2/27/20 | 4:15pm | E51-325
Reception to follow.

Kuang Xu

Associate Professor
Stanford

Abstract: We propose a general framework, dubbed Stochastic Processing under Imperfect Information (SPII), to study the impact of information constraints and memories on dynamic resource allocation. The framework involves a Stochastic Processing Network (SPN) scheduling problem in which the decision maker may access the system state only through a noisy channel, and resource allocation decisions must be carried out through the interaction between an encoding policy (who observes the state) and allocation policy (who chooses the allocation) situated on the two ends of the channel. Applications in the management of large-scale data centers and human-in-the-loop service systems are among our chief motivations. 

We quantify the degree to which information constraints reduce the size of the capacity region in general SPNs, and how such reduction depends on the amount of memories available to the encoding and allocation policies. Using a novel metric, capacity factor, our main theorem characterizes the reduction in capacity region (under “optimal” policies) for all non-degenerate channels, and across almost all combinations of memory sizes. Notably, the theorem demonstrates, in substantial generality, that (1) the presence of a noisy channel always reduce capacity, (2) more memories for the allocation policy always improve capacity, and (3) more memories for the encoding policy have little to no effect on capacity. Finally, all of our positive (achievability) results are established through constructive, implementable policies. 

Our proof program involves the development of a host of new techniques, largely from first principles, by combining ideas from information theory, learning and queueing theory. As a sub-module of one of the policies proposed, we create a simple yet powerful generalization of the Max-Weight policy, in which individual Markov chains are selected dynamically in a manner analogous to how schedules are used in a conventional Max-Weight policy.

Joint work with Yuan Zhong (University of Chicago, Booth School of Business).
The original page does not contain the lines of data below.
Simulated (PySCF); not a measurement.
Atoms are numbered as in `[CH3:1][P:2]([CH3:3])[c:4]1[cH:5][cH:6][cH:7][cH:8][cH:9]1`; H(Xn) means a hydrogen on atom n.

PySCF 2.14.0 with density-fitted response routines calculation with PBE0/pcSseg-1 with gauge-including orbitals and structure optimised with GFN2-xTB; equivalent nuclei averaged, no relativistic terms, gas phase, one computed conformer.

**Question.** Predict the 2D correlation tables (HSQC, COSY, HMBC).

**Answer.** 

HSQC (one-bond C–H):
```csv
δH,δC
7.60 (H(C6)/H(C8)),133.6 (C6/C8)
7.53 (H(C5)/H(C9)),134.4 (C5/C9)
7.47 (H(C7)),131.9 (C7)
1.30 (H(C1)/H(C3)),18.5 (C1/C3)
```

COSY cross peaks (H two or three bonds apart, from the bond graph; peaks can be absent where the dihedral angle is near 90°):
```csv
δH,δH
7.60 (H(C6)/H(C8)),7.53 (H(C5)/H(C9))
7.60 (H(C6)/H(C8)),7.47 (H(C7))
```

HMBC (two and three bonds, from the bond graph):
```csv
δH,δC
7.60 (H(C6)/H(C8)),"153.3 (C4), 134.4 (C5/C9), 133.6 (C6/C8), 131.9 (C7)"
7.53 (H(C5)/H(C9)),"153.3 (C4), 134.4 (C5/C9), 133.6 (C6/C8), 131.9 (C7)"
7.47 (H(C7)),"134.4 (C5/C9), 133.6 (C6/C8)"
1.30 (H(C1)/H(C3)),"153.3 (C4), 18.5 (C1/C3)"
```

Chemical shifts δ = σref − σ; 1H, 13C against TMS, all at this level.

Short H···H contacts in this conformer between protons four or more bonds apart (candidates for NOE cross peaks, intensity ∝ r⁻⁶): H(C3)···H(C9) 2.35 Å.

Bio: Kuang Xu was born in Suzhou, China. He is an Associate Professor of Operations, Information and Technology at the Stanford Graduate School of Business, Stanford University. He received the B.S. degree in Electrical Engineering (2009) from the University of Illinois at Urbana-Champaign, Urbana, Illinois, USA, and the Ph.D. degree in Electrical Engineering and Computer Science (2014) from the Massachusetts Institute of Technology, Cambridge, Massachusetts, USA. His research interests lie in the fields of applied probability theory, optimization, and operations research, seeking to understand fundamental properties and design principles of large-scale stochastic systems, with applications in queueing networks, healthcare, privacy and learning theory. He has received several awards including a First Place in INFORMS George E. Nicholson Student Paper Competition, a Best Paper Award, as well as a Kenneth C. Sevcik Outstanding Student Paper Award from ACM SIGMETRICS.